Roman, I worked closely with Peter Amstein on this material, so you're probably reacting to his words and not mine. :-) But it's good to hear that another implementer has made the same choices on these sorts of issues.
Stefan, it looks like the core team is still working on that feature (paper source mapping), so we don’t know yet if there are going to be any restrictions on how well it works when saving to ODF.
The way ODF does this is that each page has a page style, and each page style can have a paper-tray-name associated with it. So there could be a different paper tray/source for each page of a multipage document.
Because Word does not support more than 2 paper trays per document (one for the first page and one for all the others) if an ODF file has more than 2 paper trays specified we will have to use the “Be Predictable” principle to map those to the two we support.
Doug, thank you for the insight into ODF. Seems like a bit of a challenge to design the paper source mapping predictable while also suitable for a good automatic conversion in both directions.
What might even add to complexity, is that Word actually supports applying different first and other page trays in different sections of the document.
This is also used by Word in mailings: If you output a mailing letter with page 1 in first tray and other pages in second tray into a new document containing all the letters this is what Word will do:
Each letter will be in its own section having its own paper tray settings! If the single letter already was multi-sectioned the scenario even gets more complex.

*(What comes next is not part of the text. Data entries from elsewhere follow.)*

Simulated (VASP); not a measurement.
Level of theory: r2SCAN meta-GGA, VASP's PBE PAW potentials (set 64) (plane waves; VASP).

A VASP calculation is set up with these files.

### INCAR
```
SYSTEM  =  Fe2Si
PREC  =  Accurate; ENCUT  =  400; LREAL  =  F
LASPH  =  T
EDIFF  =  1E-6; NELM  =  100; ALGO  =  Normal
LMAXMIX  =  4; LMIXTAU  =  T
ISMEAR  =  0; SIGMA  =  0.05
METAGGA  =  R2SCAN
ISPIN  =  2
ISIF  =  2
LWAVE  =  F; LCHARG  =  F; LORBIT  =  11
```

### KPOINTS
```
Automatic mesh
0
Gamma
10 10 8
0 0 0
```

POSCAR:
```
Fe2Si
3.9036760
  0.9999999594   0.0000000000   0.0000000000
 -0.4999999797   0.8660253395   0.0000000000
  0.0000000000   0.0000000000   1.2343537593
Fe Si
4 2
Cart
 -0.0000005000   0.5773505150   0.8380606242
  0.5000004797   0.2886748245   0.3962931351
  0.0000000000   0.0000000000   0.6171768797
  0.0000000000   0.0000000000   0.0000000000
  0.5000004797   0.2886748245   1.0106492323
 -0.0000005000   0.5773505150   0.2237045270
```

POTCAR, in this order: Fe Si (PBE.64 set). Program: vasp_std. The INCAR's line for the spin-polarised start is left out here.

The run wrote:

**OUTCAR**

But I hope at least in the single-section letter scenario paper sources will be able to convert in both directions without need for manual adjustments by the user.
Please can I clarify something...
Suppose I create an ODF document using some other vendor's product. Without me realizing, this supports features which MS Office doesn't, including Gantt charts, and I decide to use them. Let's say I call my document "Product Plan (Pre-Release)".
When this is complete, my boss wants to email it to the whole company, but first she needs to edit it, to remove the word "(Pre-Release)" from the title, and she uses MS Office to make this tiny change.
Has she just trashed my Gantt charts?
Also what happens "the other way around", if I create my document using MS Office and (without realizing) MS-Only features, then she edits it using Open Office?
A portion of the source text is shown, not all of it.